Most likely "Dungeons & Dragons" will be in the title, either as the main title or subtitle, such as "Dungeons and Dragons: The Crystal Shard" or "The Crystal Shard: Dungeons & Dragons". D&D is the brand name they are selling, not FR or any specific character name.

If the studio still wants multiple D&D franchises, they would pick a naming scheme. The MCU had Thor, Hulk, Iron-Man, and Captain America to start with. All of those are easy to say. "Drizzt" wouldn't be in a movie title because having a title you can't pronounce is a death sentence. If the story is about him, they would call it "Dark Ranger" or some such, and build that as a franchise. Think of "A Star Wars Story" that Lucasfilm was trying out. "The Dark Ranger: Dungeons and Dragons". Other teams or groups could have their own franchise with a similar naming scheme, and eventually if all goes well they would do a mega crossover event like the Avengers.
 

I'd be staggered if a D&D movie introduced Drizzt, or any drow for that matter. An entire species where 99.99% are cacklingly evil psychopaths, and they're the most prominent dark-skinned civilisation in the setting, and all their pale-skinned counterparts are ethereal and elegant and majority-nice? And where the exception to the rule who is actually a nice person can only be true to his ideals by leaving his people behind and going to hang out in the Nordic-inspired north with white-skinned people (and dwarves)? Not going to fly in hollywood these days, no matter how innocently-intended. There'd definitely be Unfortunate Implications, as they say,

If they were going to mine old FR novels for a D&D movie, they should look at Azure Bonds, imho. Lots of classic D&D material and tropes there, interesting characters, and a distinctive, memorable, bananas plot.
 

Traycor

Explorer
An entire species where 99.99% are cacklingly evil psychopaths, and they're the most prominent dark-skinned civilisation in the setting, and all their pale-skinned counterparts are ethereal and elegant and majority-nice?
Expect Elves to be black, asian, caucasian, and everything else. Same for dwarves and any other "races" in FR.
 


Ratskinner

Adventurer
D&D is a game system. A movie is about characters and plot. Which characters and plot will drive the movie and make it interesting?
<snippage>
There is (I assume) plenty of characterization and actual storyline to follow there versus "random adventuring party doing random stuff."
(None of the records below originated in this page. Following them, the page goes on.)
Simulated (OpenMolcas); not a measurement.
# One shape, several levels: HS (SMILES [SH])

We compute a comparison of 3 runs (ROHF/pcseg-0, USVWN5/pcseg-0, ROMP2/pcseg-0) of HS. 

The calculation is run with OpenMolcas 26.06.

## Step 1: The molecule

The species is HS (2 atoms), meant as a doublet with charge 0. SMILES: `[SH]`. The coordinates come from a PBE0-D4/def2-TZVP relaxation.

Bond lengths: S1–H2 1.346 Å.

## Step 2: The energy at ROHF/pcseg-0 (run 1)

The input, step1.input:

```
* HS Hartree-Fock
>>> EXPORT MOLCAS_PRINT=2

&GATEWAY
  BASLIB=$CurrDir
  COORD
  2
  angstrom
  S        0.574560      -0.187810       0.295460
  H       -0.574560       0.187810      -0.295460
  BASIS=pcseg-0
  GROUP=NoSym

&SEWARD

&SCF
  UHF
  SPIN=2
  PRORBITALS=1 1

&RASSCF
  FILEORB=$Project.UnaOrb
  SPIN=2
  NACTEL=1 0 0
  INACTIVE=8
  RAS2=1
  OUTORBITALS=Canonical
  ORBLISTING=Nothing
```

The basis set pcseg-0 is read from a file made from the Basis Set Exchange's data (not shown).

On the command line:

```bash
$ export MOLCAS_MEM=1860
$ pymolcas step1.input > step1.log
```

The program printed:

I agree with your assessment of the problem. From what I see around D&D tables, D&D would be best represented by some kind of work-comedy/parody...which not surprisingly is what many of the best D&D webcomics do, IMO. Murderhoboing and point mining does not a plot make. See almost any movie based on a game franchise. Once you leave the murderhobo/fantasy-work-com aspect out of it...well, you've got a generic macguffin-chasing fantasy movie.
 

Traycor

Explorer
It'd certainly work for a generic D&D story, but when a huge part of the Drizzt books is that he can be recognised on sight as a drow and gets judged accordingly, that ain't gonna fly.
An elf that looks like a human that is ethnically black would look nothing like a drow (gray/purple/jet black, red eyes, white hair). No one is going to confuse a dark (brown) skinned elf for being a drow.
 


If the only drow in the movie is Drizzt, and he's played by a dark-skinned actor, they'd be okay. They don't have to delve into his back story too much.

Not a fan of Drizzt myself, but if you need a popular FR character to build a movie around, he's your best option.
It gets the film company out of controversial territory, but it puts the writers into a difficult spot - why save the people of the FR when they treat obviously nice guy Drizzt so badly?

And frankly, Drizzt is not a sufficiently well known character outside of the geek bubble to open a movie. None of the established FR characters are. There was a time, when D&D was down, when Drizzt had better name recognition than D&D (in Geekland). But now D&D is up and Salvatore is down (the latest Drizzt novel is ranked at 36,900 on Amazon UK).

But that's not a problem, people did not go to see Iron Man because they knew about and liked the character (outside the USA the character was a complete unknown, with the name referring to a completely different character in the UK). They went to see an inherently interesting character well played by a talented actor.

If you want to use drow characters, then Jarlaxle and Viconia are both better options. Jarlaxle is not "good" but he is intelligent, charming an charismatic, and prone to using the heal face revolving door. Viconia - film audiences won't see the "neutral evil" on her character sheet, and she is very much on the side of the heroes. But she is arrogant and sexist enough that the audience will understand why she is not popular!
 

No. But heist movies are a genre. And looting a dungeon is pretty much a heist.
There are elements of the heist movie in a typical D&D story, such as gathering together a crew with specialist skills. However, in a standard heist movie the actual heist goes like clockwork until one thing causes it all to fall apart. In D&D things are usually constantly falling apart and being patched. Again, like GotG. 12% of a plan is pretty good for an average D&D party.